Happy Mothers’ Day!

“Everything Everywhere All at Once” Review

BY: GENEVA LEE
News Editor

How can apathy and all emotions at once, complete numbness and total feeling, twinned, exist at once? So many chores and crises near and away, witness to everything. It is…too much.

Everything Everywhere all at Once (2022) delves into nihilism in the face of the infinite barrage of attention- and care – demanding tasks every person is subject to everyday. Tall expectations, duty, disappointment. The main character, Evelyn, is a laundromat owner who is facing an IRS audit, divorce from her husband, Waymond, and estrangement from her daughter, Joy, who sexuality Evelyn refuses to accept. While at the IRS, Evelyn discovers that it is possible to “jump” between different versions of oneself in infinite realities—created by splits in one’s decision-making, the life an individual would have had if they had made a different choice in the past—and one can acquire all of the memories, experiences, and skills of the alternate self. She learns that in another universe, she pushed Joy too hard in mastering jumping, and she now experiences all aspects of all realities at once, driving her insane and turning her into “Jobu Tupaki.” Jobu Tupaki seems committed to destroying all universes, and Evelyn is tasked with stopping her.

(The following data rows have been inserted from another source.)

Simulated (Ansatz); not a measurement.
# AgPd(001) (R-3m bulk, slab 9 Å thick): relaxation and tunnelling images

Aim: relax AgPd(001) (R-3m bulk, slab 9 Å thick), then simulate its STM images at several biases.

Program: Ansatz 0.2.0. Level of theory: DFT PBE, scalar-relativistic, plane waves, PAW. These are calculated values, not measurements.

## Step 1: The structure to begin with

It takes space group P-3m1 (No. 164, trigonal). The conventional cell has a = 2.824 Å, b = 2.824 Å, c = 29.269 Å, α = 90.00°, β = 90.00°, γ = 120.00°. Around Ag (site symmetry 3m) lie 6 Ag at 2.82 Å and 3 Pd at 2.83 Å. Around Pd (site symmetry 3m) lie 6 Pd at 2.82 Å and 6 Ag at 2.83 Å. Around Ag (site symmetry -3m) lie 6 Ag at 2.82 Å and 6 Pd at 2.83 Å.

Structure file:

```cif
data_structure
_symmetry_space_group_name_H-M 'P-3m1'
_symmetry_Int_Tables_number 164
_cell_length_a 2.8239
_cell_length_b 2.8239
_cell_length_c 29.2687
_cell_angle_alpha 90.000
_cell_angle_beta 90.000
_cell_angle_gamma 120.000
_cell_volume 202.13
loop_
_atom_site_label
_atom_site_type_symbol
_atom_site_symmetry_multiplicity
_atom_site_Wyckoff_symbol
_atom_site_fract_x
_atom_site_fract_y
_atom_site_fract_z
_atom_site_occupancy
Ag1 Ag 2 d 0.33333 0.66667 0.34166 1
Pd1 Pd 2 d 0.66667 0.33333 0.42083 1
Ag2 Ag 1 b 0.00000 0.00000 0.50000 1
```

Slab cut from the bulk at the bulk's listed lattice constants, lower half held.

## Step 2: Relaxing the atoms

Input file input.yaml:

The film shows Evelyn’s alternate lives—one she is particularly pulled into is a life where she turned down Waymond and became a Chinese movie star. A chef, an opera singer, so many lives that are just better. Evelyn becomes increasingly skilled at jumping, and when she encounters Jobu Tupaki, she learns her daughter isn’t trying to destroy the multiverse, but pull Evelyn in so that she experiences and understands the abject apathy of believing that nothing matters when there is so much at once. Evelyn falls into the same despair, until her husband reminds her to always be kind and hopeful, and she tells Jobu Tupaki that she will always choose to be with her, no matter where else she could be, and she will always cherish the small, bright moments of joy and meaning with her against the deluge of all else. Jobu Tupaki reconciles with Evelyn and becomes Joy again.

This sci-fi film, like many others, distracts with the fanaticism of the genre and complexity of the plot so that the audience doesn’t even recognize the emotional impact until the film tips its hand and pulls tears at the perfect moment. The resonance, the understanding, and empathy of this film, how I feel every day in a world that is too harsh and too much for just one girl who just wants to lay on the floor, and how it is love that strikes through the dense metal of life and cuts parts and sandstorm with blue clean air. Everything is an ode to love, to mother’s love, honoring the bond between child and caregiver (whether that is a mother or another parent, grandparent, sibling, mentor). This film washed me in the love of the person that I care about most, who I live for when there is nothing else, who I tell everything and snuggle with, my mom. There is no one in life who compares to her, whose name every person cries when in their greatest need… Mom.

This is the same person who gave us life damned us to these circumstances, entered our names into a social contract to which we never consented. Mothers are the ones who not just give but force life. But they are the ones who hold our hands always, even imperfectly, who show us the world, who find the four-leaf clover in the field and put it between the folds of the book so we can keep and look at it years later. They’re the ones who give life Life.

Most action movie heroes are the buff, tall, white men who male yuppie viewers wish that they were, the Captain America whose shoes they could see themselves filling in their dreams. For lip service to diversity, a svelte Scarlett Johansson is given screen time, but they don’t cast her to represent the girls who want to be heroes, she’s for the teenaged boys and men. But Michelle Yeoh, who plays Evelyn, 59 years old, a mom, ESL, twiggy, who doesn’t “achieve” glory or material wealth at the end, let alone widespread recognition or fame—I see my mom, Michelle, 52 years old, a mom, on the screen. I see a regular woman, with shortcomings, with the wrinkles I’ll have, a person that I could actually be. Yeoh is no longer a Bond Girl, nor Bond: She’s more.  

There has rarely ever been a movie made that can make its audience feel like this. This is the only film that has really understood arguably the most important thing in life. The thing that matters most. The person who is everything and is everywhere with me at all times.